Last week, the US circulated a draft resolution which it intends to present to the UN Security Council that would give the American Navy and Air Force the power to interdict North Korean ships at sea to determine if they were transporting “weaponry material” or fuel and that US forces would be given “the right” to use “all necessary measures” to “enforce compliance.”*

Not surprisingly, Nikky Haley, the blood-thirsty and incompetent American Ambassador to the UN, has enthusiastically backed the resolution, utterly clueless of its ramifications if passed, the most horrific of which would be the igniting of WWIII.  Trump’s selection of the neocon mouthpiece as UN Ambassador has been a disaster on several fronts: first, it was an early and quite telling sell out of his political base whom he promised an American First foreign policy of less belligerency and intervention.  Second, Haley had no foreign policy experience and has made a fool of herself internationally on more than one occasion with her inane statements.

That the US is even considering such a provocative scheme once again shows the hubris which exists within its vast corridors of power.  Any other country which would suggest such an audacious act would be rightly condemned, ostracized, and labeled as a rogue state.  Yet, it is US lawmakers, policy wonks, and the CIA/NSA-directed American press corps that charge others (mostly those who do not kowtow to US dictates) of “terrorism.”

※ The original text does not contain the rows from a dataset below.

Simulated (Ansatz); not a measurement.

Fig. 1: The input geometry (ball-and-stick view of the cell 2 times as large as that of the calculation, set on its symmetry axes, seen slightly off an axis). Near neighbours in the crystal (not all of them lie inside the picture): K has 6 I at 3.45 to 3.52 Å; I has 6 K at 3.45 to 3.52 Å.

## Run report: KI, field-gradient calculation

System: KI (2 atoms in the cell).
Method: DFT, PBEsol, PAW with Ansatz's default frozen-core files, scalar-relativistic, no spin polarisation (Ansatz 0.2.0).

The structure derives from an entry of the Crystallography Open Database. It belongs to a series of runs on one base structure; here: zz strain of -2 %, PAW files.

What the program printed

This year, as of yet, North Korea has not been responsible for a single death of a foreign national.  Nor has the tiny communist state ever used a nuclear weapon against an enemy like the US did with its immoral and hellish destruction of two Japanese cities, Hiroshima and Nagasaki at the conclusion of WWII.

On the other hand, since the start of the Trump Presidency, US-backed forces have been responsible for the deaths of some 3700 civilians in Mosul, Iraq.**  This is not to mention its murderous armed strikes in Yemen and Afghanistan.  Nor is American aggression limited to direct military action, but its arms supply sales to despots and its puppets has escalated tensions and makes conflicts that do break out much more brutal.

Fortunately, for the future of global peace, US hegemony is coming to an end.  The nation is hopelessly broke while its welfare/warfare economy is beyond reform and faltering badly which means that when the inevitable collapse does happen, it will mean the end or a serious pull back of the Empire.  A similar situation took place in Great Britain in 1945 after it took part in another senseless global conflict which liquidated the British Empire once and for all.

Any sober thinking realist would recognize the deteriorating societal and economic conditions at home, yet because of the collective hubris embedded in the political class, American bellicosity continues.

The last hope of changing US overseas affairs in a peaceful direction was Donald Trump who throughout the campaign spoke of an American First foreign policy which garnered widespread support.  Within Trump’s foreign policy statements, however, there were many troubling ones: call for increased defense spending, “wiping out ISIS,” updating the nation’s nuclear arsenal, putting an end to the North Korean “problem.”  The encouraging words about non-intervention and getting along with Russia were quickly scuttled while the militaristic side of Trump’s campaign rhetoric has won the day.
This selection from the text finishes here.